Details
-
Bug
-
Status: Resolved
-
Major
-
Resolution: Fixed
-
2.0.0, 2.1.0, 2.2.0
-
None
Description
During worker startup, it starts many threads including executor threads, and then registers two shutdown hooks, first hook will invoke worker::shutdown, the second hook will sleep for 3 seconds before force halting the whole process.
We have seen a case where a deadlock happened. Imaging there is a bolt in a topology consistently fails at prepare stage and throws RuntimeException. This thread will eventually invoke Runtime.getRuntime().exit. The code path is:
There are three scenarios here.
Scenario 1
If two shutdown hooks are registered before this bolt's prepare method is invoked, when this bolt throws RuntimeException, it eventually invokes Runtime.getRuntime().exit, which triggers two shutdown hooks to start. And then this bolt executor thread waits for these two shutdown hooks to finish.
https://github.com/AdoptOpenJDK/openjdk-jdk8u/blob/jdk8u242-b08/jdk/src/share/classes/java/lang/ApplicationShutdownHooks.java#L104-L111 (we use this openJDK8u242 version)
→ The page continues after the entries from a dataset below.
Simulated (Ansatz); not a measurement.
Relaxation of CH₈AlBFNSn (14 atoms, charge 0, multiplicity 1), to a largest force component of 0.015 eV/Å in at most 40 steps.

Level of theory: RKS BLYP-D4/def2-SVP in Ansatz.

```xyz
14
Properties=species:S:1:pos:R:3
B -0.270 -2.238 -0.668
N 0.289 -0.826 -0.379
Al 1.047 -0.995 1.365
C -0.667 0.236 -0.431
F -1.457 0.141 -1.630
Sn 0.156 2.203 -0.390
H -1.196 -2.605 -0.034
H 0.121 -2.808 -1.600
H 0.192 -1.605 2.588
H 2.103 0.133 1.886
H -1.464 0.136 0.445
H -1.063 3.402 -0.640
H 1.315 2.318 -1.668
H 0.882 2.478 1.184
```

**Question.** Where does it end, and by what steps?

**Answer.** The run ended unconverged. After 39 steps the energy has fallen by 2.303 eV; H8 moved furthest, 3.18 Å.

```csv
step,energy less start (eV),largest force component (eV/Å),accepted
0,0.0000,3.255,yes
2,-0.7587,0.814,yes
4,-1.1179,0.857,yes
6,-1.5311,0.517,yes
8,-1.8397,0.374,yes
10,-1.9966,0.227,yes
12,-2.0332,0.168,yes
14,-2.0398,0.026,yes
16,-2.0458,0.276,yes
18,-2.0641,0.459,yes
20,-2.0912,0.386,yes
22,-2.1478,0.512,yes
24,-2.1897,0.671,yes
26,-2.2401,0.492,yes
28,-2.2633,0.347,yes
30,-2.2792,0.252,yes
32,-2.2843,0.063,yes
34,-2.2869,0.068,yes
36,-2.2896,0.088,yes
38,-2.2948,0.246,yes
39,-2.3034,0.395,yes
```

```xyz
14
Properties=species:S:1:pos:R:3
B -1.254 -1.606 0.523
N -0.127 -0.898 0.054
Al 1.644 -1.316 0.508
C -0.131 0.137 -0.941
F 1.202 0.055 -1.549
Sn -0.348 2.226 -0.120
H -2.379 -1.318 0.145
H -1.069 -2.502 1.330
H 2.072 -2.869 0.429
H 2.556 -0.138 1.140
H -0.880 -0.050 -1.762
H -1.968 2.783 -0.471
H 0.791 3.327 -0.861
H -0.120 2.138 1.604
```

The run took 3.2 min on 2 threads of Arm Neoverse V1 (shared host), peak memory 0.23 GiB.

However, what the first shutdown hooks does is to invoke worker::shutdown method
https://github.com/apache/storm/blob/v2.1.0/storm-client/src/jvm/org/apache/storm/daemon/worker/Worker.java#L467-L469
which will interrupt all executor threads and then wait for them to finish
However, this bolt executor thread ignores InterruptedException and continues to wait for the first hook to finish. Hence there is a dead lock between the first shutdown hook and the bolt executor thread. After 3 seconds, the second shutdown hook force halting the worker process. So in the log, you will see "Forcing Halt..."
Scenario 2
If the bolt executor thread invokes prepare method earlier than the main thread registers these two shutdown hooks, because the bolt executor thread already triggers shutdown, the main thread will receive an IllegalStateException("Shutdown in progress")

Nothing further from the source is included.